Hidden away in the backyard of Europe is a treasure-house of soulful tunes and jiving rhythms. On a musical trail of Slovakia.

An old single-stringed fiddle is the best company to keep when wandering through a village festival brimming with music and dance. I was like Alice in Wonderland as I strolled past the kaleidoscope of quaint handicrafts, colourfully dressed musicians and their joyful melodies filling the air, the fragrance of fresh, home-baked bread and the earthy tang of local wines. I was reminded of a couplet by Indian poet Majboor, “Na koi Guru, na koi chela, mele mein akela, akele mein mela” (There is no guru, nor is there any disciple. I am alone in the celebration, and in my solitude I celebrate!). I was the only Indian walking the lanes of the quaint little Slovak town of Hrushov!

At the town's Hontianska Parada village folklore festival, I was charmed by the affable smiles from local lads dressed in the traditional linen croy rendering traditional folk tunes on their accordions with me spontaneously fiddling-in, flirtatious gypsy damsels inviting me for a dance and the rumble of hardy laughter and all-night merry making that ushered in the first rays of dawn!

Shepherd's song

After a night of non-stop jam sessions, I head to the historic Slovak town of Banska Bystrica for some musical mysticism. As I sip a dry red wine from the country's famous Tokaj region, soulful strains of a shepherd's flute from across the street captivate my senses! The words of the legendary Persian mystic poet Rumi resound in my mind: “Beshno az ney chon shekaayat mikonad/Vaz jodaayee'ha hekaayat mikonad/Kaz neyestaan ta maraa babride'and/Dar nafiram, mard o zan naalide'and.” (Listen to the reed as it complains/And tells tales of its separation and says/“ever since from my reed-bed was I severed/Mankind has cried out through the flute that I have become.)

Making my way past young cyclists and wayside cafes, I arrive at the workshop of celebrated Fujara maker Michal Filo. The burly gent demonstrated how the Fujara (pronounced Fuyara) - the traditional Slovak Shepherd flute – is made and the various tones and pitches followed by a soothing melody.

Classical masterpieces

At Banska Stiavnica, a fairytale Slovak town, a soiree of scintillating classical masterpieces awaited me. A concert in a Protestant Church organised by the Cap a L'est international French music festival was a treat as veteran French violinist Patrick Chemla rendered masterpieces by greats like Bach, Bela Bartok and Fritz Kreisler with impeccable mastery.
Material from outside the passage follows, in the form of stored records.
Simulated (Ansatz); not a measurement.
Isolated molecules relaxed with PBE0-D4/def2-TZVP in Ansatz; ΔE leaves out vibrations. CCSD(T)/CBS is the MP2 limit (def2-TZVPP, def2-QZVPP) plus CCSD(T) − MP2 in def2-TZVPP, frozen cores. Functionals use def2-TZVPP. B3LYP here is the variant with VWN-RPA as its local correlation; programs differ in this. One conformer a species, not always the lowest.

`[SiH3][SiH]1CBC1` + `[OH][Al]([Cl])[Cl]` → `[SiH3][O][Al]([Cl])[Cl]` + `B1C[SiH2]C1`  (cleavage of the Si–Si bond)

Chemla's total command over the instrument and flawless control while rendering difficult and acrobatic passages that spanned several octaves was breathtaking! Retaining the composer's intent, Chemla retained the original essence of the compositions, yet soared high with his own spontaneous master touch.

Time to rock

From Patrick Chemla's exquisite classicism to Slovak alternative and rock was a welcomed transition. An energetic performance by the famous alternative group Oblastne Skutocnosti (Slovak for ‘a village reality') at the Art Café in Banska Stiavnica enlivened the weekend. Blending my tabla rhythms with bass, horns and strings was an adrenalin pump as was my jam with young guitarist Lubo Petruska of Chikilikitua, a celebrated alternative group in Preshov.

An unforgettable thematic and satirical performance by noted group Sto Much (100 flies) in Bratislava was a refreshing rib-tickler with humorous elements mixed with catchy rhythms and instrumentals.

Gypsy rhapsodies

After listening to heart-rendering Bach by organist Frantisek Beer on the old organ with 4000 pipes of different sizes and pitches at the grand St. Elizabeth's Cathedral in the dazzling city of Kosice, I head for ‘Romathan', the country's famous Gypsy theatre for a rendezvous with master musicians with fascinating tales to share. The Romani Gypsies of Slovakia are known to have Indian origins. Not only do they share common physical features with Indians, but even their Romani language still uses several Hindi words like ‘kaak' (nose), ‘kaan' (ear) among others.

After an intriguing account of their Punjabi and Kathiawadi Gujarati roots, and their journey to Europe from India, the Romanis played some exhilarating music on the Cimbalom (a traditional santoor-like instrument), the violin and the cello. The energy was volcanic, their affection, heart-warming as they greeted their ‘long lost countryman' with the old Gypsy saying ‘Aves Bachtalo the Sasto' (be happy and healthy)!